Murphy's Laws in Software Engineer

Murphy's Laws About Programming

Murphy's Computer Laws

1. No matter how many resources you have, it is never enough.
2. Any cool program always requires more memory than you have.
3. When you finally buy enough memory, you will not have enough disk space.
4. Disks are always full. It is futile to try to get more disk space. Data expands to fill any void.
5. If a program actually fits in memory and has enough disk space, it is guaranteed to crash.
6. If such a program has not crashed yet, it is waiting for a critical moment before it crashes.
7. No matter how good of a deal you get on computer components, the price will always drop immediately after the purchase.
8. All components become obsolete.
9. The speed with which components become obsolete is directly proportional to the price of the component.
10. Software bugs are impossible to detect by anybody except the end user.

Murphy's Hardware Laws

1. The maintenance engineer will never have seen a model quite like yours before.
2. It is axiomatic that any spares required will have just been discontinued and will be no longer in stock.
3. Any VDU, from the cheapest to the most expensive, will protect a twenty cent fuse by blowing first.
4. Any manufacturer making his warranties dependent upon the device being earthed will only supply power cabling with two wires.
5. If a circuit requires n components, then there will be only n - 1 components in locally-held stocks.
6. A failure in a device will never appear until it has passed final inspection.
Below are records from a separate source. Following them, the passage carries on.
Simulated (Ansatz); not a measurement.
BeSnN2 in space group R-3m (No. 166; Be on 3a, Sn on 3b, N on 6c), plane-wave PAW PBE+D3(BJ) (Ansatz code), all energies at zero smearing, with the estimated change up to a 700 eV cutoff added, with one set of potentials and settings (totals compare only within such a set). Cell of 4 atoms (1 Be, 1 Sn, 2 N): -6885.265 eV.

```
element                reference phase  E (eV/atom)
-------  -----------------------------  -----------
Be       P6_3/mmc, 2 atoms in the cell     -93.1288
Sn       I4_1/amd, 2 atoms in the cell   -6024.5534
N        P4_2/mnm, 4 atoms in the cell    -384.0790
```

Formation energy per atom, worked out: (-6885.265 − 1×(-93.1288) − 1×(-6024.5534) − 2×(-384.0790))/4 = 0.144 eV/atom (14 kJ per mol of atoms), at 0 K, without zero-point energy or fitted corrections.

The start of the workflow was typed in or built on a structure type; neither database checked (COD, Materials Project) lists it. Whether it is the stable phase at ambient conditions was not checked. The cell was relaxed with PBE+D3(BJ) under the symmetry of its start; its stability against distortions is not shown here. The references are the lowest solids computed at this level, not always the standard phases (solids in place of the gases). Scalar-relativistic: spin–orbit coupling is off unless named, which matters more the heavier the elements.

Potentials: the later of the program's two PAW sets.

Murphy's Laws on Technology

1. You can never tell which way the train went by looking at the track.
2. Logic is a systematic method of coming to the wrong conclusion with confidence.
3. Technology is dominated by those who manage what they do not understand.
4. An expert is one who knows more and more about less and less until he knows absolutely everything about nothing.
5. Tell a man there are 300 billion stars in the universe and he'll believe you; tell him a bench has wet paint on it and he'll have to touch to be sure.
6. All great discoveries are made by mistake.
7. The first myth of management is that is exists.
8. A failure will not appear until the unit has passed final inspection.
9. Nothing motivates a man more than to see his boss putting in an honest day's work.
10. Some people manage by the book, even they don't know who wrote the book, or even what book.
11. To spot the expert, pick the one who predicts the job will take the longest and cost the most.
12. After all is said and done, a hell of a lot more is said than done.
13. Any system which depends on human reliability is unreliable.
14. The only perfect science is hindsight.
15. If it's not in the computer, it doesn't exist.
16. When all else fails, read the instructions.
17. If there is a possibility of several things going wrong, the one that will cause the most damage will be the one to go wrong.
18. When any instrument is dropped, it will roll into the least accessible corner.
19. Any simple theory will be worded in the most complicated way.
20. The degree of technical competence is inversely proportional to the level of management.
21. Build a system that even a fool can use and only a fool will want to use it.
22. After all is said and done, a lot more is said than done.
23. Any circuit design must contain at least one part which is obsolete, two parts which are unobtainable and three parts which are still under development.
24. If you can't understand it, it is intuitively obvious.
25. If an experiment works, something has gone wrong.
26. The degree of technical competence is inversely proportional to the level of management.